In my research for answers to my questions, I found an interesting article about different brands of gelatin can produce different levels of firmness. He contacted the company about the differences in the gelatin, and their answer was a formula that converted one "bloom" (gelling factor of the gelatin) factor to another. The author of the article got angry because he didn't understand it. What's so hard to figure this out? Weight (Bloom 2) = weight (Bloom 1) x square root (Bloom1/Bloom2). I'm not sure why he freaked out about this basic math showing the ratio between the two products. It's not like they wanted him to solve a calculus or even an algebra problem. The article was very interesting and it does show the problem of how to standardize recipes when the intrinsic property of an essential ingredient differs from one to another, but the guy really shouldn't have freaked out about simple math.

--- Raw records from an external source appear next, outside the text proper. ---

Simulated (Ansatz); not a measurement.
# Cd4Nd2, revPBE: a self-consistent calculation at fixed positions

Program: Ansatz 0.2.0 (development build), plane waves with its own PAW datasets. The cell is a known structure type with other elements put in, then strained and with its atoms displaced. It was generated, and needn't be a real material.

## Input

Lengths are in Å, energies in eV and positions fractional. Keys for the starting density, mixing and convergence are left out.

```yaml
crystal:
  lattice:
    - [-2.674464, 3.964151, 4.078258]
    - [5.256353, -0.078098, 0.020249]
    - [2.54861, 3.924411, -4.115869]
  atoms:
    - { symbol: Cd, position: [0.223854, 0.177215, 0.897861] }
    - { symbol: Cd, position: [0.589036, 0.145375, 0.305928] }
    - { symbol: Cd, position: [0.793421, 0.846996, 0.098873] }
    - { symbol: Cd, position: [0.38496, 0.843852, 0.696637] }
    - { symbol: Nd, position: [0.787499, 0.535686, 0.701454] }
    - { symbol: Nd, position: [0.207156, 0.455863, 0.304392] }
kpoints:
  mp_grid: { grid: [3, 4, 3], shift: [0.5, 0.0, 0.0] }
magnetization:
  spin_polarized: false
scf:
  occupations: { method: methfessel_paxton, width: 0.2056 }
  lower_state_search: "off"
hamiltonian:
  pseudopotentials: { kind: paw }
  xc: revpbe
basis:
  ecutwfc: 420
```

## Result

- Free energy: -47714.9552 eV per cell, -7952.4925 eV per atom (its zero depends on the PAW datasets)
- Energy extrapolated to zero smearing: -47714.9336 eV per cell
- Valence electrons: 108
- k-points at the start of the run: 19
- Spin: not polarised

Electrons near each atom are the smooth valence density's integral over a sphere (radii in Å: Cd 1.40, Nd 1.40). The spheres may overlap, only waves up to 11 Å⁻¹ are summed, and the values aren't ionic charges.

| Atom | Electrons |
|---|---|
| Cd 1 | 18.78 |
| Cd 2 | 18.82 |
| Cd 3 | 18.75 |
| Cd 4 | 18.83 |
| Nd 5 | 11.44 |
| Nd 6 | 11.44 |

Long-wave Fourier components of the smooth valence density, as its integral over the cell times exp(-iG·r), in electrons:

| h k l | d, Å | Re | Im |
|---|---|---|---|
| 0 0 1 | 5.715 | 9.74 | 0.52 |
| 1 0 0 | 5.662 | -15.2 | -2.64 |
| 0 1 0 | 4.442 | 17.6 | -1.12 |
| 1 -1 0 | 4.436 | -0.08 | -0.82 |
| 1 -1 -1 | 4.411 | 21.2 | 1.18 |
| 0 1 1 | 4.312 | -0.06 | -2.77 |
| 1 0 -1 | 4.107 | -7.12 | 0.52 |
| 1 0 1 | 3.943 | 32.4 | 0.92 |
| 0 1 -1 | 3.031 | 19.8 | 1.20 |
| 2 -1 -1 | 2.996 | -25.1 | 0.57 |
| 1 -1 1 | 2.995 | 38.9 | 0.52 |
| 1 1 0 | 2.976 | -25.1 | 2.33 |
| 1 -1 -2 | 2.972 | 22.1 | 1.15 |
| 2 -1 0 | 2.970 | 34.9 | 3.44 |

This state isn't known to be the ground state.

This reminds me of something else food and math related that I came across a while back. Someone wanted to make a cheesecake in a 25 cm round pan, but the recipe is for a cake in a 20 cm round pan so the person wanted to know what needs to be changed in the recipe to accommodate the new pan size. Someone replied that the person should increase the amount of ingredients by 25-30%. I really have no idea how that person got that answer because the area of a 25 cm round pan is about 1.5 times greater than a 20 cm round pan so you'll need a 50% or so increase of ingredient. Again, simple geometry math needed to figure this out.